Bollinger Bands

Posted by Scriptaty | 6:04 AM

Bollinger Bands are a type of trading “envelope” consisting of lines plotted above and below a moving average, which are designed to capture a market’s typical price fluctuations.

The indicator is similar in concept to the moving average envelope, with an important difference: While moving average envelopes plot lines a fixed percentage above and below the average (typically three percent above and below a 21-day simple moving average), Bollinger Bands use standard deviation to determine how far above and below the moving average the lines are placed.

As a result, while the upper and lower lines of a moving average envelope move in tandem, Bollinger Bands expand during periods of rising market volatility and contract during periods of decreasing market volatility.

Bollinger Bands were created by John Bollinger, CFA, CMT, the president and founder of Bollinger Capital Management (see Active Trader, April 2003, p. 60).

By default, the upper and lower Bollinger Bands are placed two standard deviations above and below a 20-period simple moving average.

Upper band = 20-period simple moving average + 2 standard deviations

Middle line = 20-period simple moving average of closing prices

Lower band = 20-period simple moving average - 2 standard deviations

Bollinger Bands highlight when price has become high or low on a relative basis, which is signaled through the touch (or minor penetration) of the upper or lower line.
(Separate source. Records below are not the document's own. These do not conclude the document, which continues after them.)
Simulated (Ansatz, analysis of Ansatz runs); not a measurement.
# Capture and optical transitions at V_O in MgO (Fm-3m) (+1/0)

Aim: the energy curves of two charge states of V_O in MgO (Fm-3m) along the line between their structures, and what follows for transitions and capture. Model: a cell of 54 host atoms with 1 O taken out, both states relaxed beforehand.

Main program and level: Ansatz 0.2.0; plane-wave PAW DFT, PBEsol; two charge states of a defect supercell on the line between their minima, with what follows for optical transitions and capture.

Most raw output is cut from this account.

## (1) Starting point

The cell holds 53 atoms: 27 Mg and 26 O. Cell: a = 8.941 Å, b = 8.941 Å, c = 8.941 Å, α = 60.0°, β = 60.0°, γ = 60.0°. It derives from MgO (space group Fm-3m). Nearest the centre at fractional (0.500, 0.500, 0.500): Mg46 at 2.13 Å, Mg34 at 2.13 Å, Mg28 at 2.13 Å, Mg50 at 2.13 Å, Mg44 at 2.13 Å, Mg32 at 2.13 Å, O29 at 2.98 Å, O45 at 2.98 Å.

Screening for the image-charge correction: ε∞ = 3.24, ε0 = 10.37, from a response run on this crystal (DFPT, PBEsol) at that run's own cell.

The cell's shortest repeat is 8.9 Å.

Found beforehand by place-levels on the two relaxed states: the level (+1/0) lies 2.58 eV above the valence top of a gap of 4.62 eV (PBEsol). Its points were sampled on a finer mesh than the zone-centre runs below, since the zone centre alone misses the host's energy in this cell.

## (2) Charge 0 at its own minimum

However, Bollinger stresses that price touching the lower or upper band does not constitute an automatic buy or sell signal. For example, a close (or multiple closes) above the upper band or below the lower band reflects stronger upside or downside momentum that is more likely to be a breakout (or trend) signal, rather than a reversal signal. Accordingly, Bollinger suggests using the bands in conjunction with other trading tools that can supply context and signal confirmation.